Opinion: Statehood is not a celebration for all Hawaiians
By Jessica Luthi
EDITOR IN CHIEF
Recently, Hawaii had its 50th anniversary of statehood. But for some, there was no cause for celebration. The issues surrounding statehood, annexation and overthrow have been very controversial. As a kanaka, or native Hawaiian, it’s difficult to take a stand for or against these issues because of the severe distortion of what actually happened.
In 1893, Queen Lili’uokalani was overthrown by members of the Committee of Safety, a group of American and European men led by Lorrin Thurston. The committee’s goal was to impose a new government in Hawaii.
Proponents believe Thurston had his own political agenda, but opposition believed the monarch failed to obey the laws all citizens had to obey. No one knows for sure. In 1896, President William McKinley was voted into office and signed a resolution in 1898 annexing Hawaii, which, as a result, became a state on June 27, 1959.
During the overthrow, President Grover Cleveland, a good friend of the queen, refused to annex Hawaii. He even urged the provisional government to reinstate the monarch, but Sanford B. Dole, the so-called president of the islands, refused. The Blount Report found the Committee of Safety guilty of illegally overthrowing the crown. The document’s objectivity has been questioned by opponents to sovereignty because of the friendship between President Cleveland and Queen Lili’uokalani’. Whether Thurston and his group of conspirators really overthrew the monarch illegally has yet to be solidly proven.
The legality of how Hawaii was annexed has also been questioned by many Hawaiians. Even after nearly 38,000 people signed the “Ku’e Petitions” in protest, the United States government pushed through the Newland Resolution, which annexed Hawaii.

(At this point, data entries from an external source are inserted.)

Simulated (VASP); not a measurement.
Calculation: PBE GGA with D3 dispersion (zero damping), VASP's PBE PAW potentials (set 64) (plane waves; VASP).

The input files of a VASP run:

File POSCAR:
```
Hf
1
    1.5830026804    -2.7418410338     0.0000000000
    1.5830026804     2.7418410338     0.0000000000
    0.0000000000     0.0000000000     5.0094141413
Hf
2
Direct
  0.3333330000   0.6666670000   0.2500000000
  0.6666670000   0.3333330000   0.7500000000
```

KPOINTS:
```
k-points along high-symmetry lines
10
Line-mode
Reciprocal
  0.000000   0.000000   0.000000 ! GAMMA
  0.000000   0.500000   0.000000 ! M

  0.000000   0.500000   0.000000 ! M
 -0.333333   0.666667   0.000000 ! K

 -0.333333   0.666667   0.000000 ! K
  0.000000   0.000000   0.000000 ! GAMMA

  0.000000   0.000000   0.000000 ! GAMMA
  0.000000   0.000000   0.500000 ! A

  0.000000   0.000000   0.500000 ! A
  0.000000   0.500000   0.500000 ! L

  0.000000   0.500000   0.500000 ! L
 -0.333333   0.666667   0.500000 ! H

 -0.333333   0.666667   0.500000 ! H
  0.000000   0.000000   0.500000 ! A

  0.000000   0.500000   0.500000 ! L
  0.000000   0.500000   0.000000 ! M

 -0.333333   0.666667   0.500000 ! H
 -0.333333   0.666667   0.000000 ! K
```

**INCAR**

Opposition to Hawaiian sovereignty claims there was a treaty between the Republic of Hawaii and the U.S., but this is simply not so because the so called treaty was actually a resolution. No treaty was ever accepted by the people of Hawaii, making the annexation of Hawaii a grievous error for the United States.
Nearly 60 years passed before Hawaii became the 50th state of the union. Proponents of sovereignty for the Hawaiian people have suggested its statehood was illegal. Dr. Kekuni Blaisdell — a major player of the Kanaka Maoli sovereignty movement — believes these acts were crimes committed against the Hawaiian people. “It’s a violation of international law,” Blaisdell said on the Aug. 27 showing of the PBS program “Hawaii’s Insight.”
But was it really the responsibility of the U.S. to inform the people of Hawaii they have been “colonized,” as the opposition to statehood has put it? Absolutely not. The Hawaiian people have let themselves become poor, claiming they were oppressed into poverty. Being a kanaka myself, I’m not saying that I’m unsympathetic to Kanaka Maolis or the plight of the Hawaiian people, but I believe this is nothing but an excuse.
While I have some misgivings about Hawaii’s statehood, I cannot deny it helped improve the conditions on the islands. I agree that acts leading up to the overthrow were inappropriate and shady, but the Hawaiian people need to move on. Why rehash the past?
In 1993 President Bill Clinton signed the Apology Resolution, which is a milestone for many Hawaiian people. It solidified the Kanaka Maoli’s claims that the U.S. government overthrew their queen. In all truth, was it really the U.S. who overthrew the queen? No, it was not. The U.S. only took responsibility because of pressure from the sovereignty movement.
The Hawaiian people are split about the nature of statehood because of the validity of claims from both proponents and the opposition. Statehood, however, has been good for them. Many poor families live on welfare, social security, and other U.S. programs.
We simply cannot go back. Let’s not think about past wrongs, but about how we can move forward as a unified people, as a unified state and as a unified country.